David Bowie in The Man Who Fell to Earth. Photo: Supplied
Iggy Pop, whose solo recording career began with two albums produced by David Bowie, has said in an interview that he had still not fully processed Bowie's death, at 69, on January 10.
"The friendship was basically that this guy salvaged me from certain professional and maybe personal annihilation - simple as that," said Pop, who is 68. "A lot of people were curious about me, but only he was the one who had enough truly in common with me, and who actually really liked what I did and could get on board with it, and who also had decent enough intentions to help me out. He did a good thing."
He added, "He resurrected me."
Pop reflected: "He was more of a benefactor than a friend in a way most people think of friendship. He went a bit out of his way to bestow some good karma on me."
They had lost touch after 2002, when Bowie hoped to sign Pop to his new record label - he was under contract elsewhere - and schedule conflicts prevented Pop from performing at the Meltdown festival in London that Bowie was curating.
Iggy Pop at the Sebel Townhouse in Sydney in 1979.
Pop met Bowie in 1971, a period of excess when "we were all pretty bad but he was at least viable," Pop said. In 1976, Bowie invited Pop to travel along with him as a "fly on the wall" on the tour following the release of Bowie's album "Station to Station." Onstage, Bowie portrayed his Thin White Duke character while flooded in white light.
"He was really disciplined," Pop said. "That was at a time when it might be 700 people in Albuquerque, it might be 15,000 at the Garden, it might be 300 people in Zurich, etc. He did a great show every night. I don't care where it was."

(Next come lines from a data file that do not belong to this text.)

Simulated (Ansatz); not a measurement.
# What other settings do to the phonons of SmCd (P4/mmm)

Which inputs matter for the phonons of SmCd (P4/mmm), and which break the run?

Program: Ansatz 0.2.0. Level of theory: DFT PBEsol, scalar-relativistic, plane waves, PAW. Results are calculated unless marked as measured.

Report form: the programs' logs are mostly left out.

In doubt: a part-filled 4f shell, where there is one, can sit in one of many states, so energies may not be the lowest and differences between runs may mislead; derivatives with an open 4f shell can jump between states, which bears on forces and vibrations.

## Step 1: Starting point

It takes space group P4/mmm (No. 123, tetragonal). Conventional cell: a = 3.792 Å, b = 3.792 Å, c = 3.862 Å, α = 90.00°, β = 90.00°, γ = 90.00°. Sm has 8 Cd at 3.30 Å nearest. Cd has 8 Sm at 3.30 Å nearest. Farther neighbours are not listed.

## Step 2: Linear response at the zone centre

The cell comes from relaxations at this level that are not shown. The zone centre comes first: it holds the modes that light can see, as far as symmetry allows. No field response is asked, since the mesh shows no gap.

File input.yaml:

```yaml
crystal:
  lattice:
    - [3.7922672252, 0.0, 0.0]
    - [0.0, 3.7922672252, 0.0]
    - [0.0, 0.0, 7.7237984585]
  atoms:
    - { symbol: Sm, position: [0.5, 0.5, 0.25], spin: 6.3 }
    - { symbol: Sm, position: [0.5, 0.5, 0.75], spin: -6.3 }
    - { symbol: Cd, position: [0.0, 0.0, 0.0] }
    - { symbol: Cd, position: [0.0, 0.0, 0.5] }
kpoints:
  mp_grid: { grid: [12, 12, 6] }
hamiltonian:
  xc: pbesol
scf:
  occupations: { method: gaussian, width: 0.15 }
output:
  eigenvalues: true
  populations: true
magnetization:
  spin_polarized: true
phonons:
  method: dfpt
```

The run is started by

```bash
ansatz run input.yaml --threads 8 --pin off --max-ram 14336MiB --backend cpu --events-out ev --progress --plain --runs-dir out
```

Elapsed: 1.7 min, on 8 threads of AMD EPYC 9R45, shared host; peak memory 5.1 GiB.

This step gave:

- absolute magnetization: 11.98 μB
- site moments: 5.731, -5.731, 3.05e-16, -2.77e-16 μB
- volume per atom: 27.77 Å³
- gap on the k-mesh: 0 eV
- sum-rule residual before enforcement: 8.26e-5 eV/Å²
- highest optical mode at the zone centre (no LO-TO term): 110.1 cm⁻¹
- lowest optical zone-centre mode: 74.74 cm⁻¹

After the tour, Bowie produced Pop's 1977 solo debut album, The Idiot, while travelling in France and Germany and working together on songs - often with Bowie providing music and perhaps a title and Pop completing it with melodies and lyrics. "He subsumed my personality, lyrically, on that first album," Pop said. He compared Bowie with the character in George Bernard Shaw's Pygmalion and the musical My Fair Lady.
David Bowie in Nicolas Roeg's 1976 film 'The Man Who Fell To Earth'. Photo: Courtesy Rialto Pictures/Studio
At times, Pop said, it was like having "Professor Higgins say to you: 'Young man, please, you are from the Detroit area. I think you should write a song about mass production." (He did: Mass Production.)
Pop's Nightclubbing, a song on The Idiot that reflected post-concert club excursions across Europe with Bowie, was recorded with a cheap synthesizer and an early drum machine, the only equipment available after a recording session had been packed up. "He said, 'I can't put out a record with that,'" Pop recalled. "I said, 'But I can.' And he smiled, and he realised this was a playground for him. I always tried to encourage his worst impulses in those directions. I was a fan."
When Bowie moved to Berlin, Pop occupied a room in Bowie's apartment there "over the auto parts store," he said. The title song for Pop's next album, Lust for Life, germinated in that apartment.
Pop and Bowie, seated on the floor - they had decided chairs were not natural - were waiting for the Armed Forces Network telecast of Starsky & Hutch. The network started shows with a call signal that, Pop said, went "beep beep beep, beep beep beep beep, beep beep beep," the rhythm, which is also like a Motown beat, that was the foundation for Lust for Life. Pop recalled, "He wrote the (chord) progression on ukulele, and he said, 'Call it Lust for Life, write something up."
Bowie "saw me sometimes, when he wanted to voice it that way, as a modern Beat or a modern Dostoyevsky character or a modern van Gogh," Pop said. "But he also knew I'm a hick from the sticks at heart."
Iggy Pop performs at the Big Day Out in Melbourne, 2011. Photo: Paul Rovere
By contrast, Bowie was "worldly," Pop said. "I learned things that I still use today. I met the Beatles and the Stones, and this one and that one, and this actress and this actor and all these powerful people through him. And I watched. And every once in a while, now at least, I'm a little less rustic when I have to deal with those people."
Bowie made a point of visiting Pop's parents in Detroit, where they were living in a trailer. "He came to my parents' trailer, and the neighbours were so frightened of the car and the bodyguard they called the police," Pop said. "My father's a very wonderful man, and he said, 'Thank you for what you're doing for my son.' I thought: Shut up, Dad. You're making me look uncool."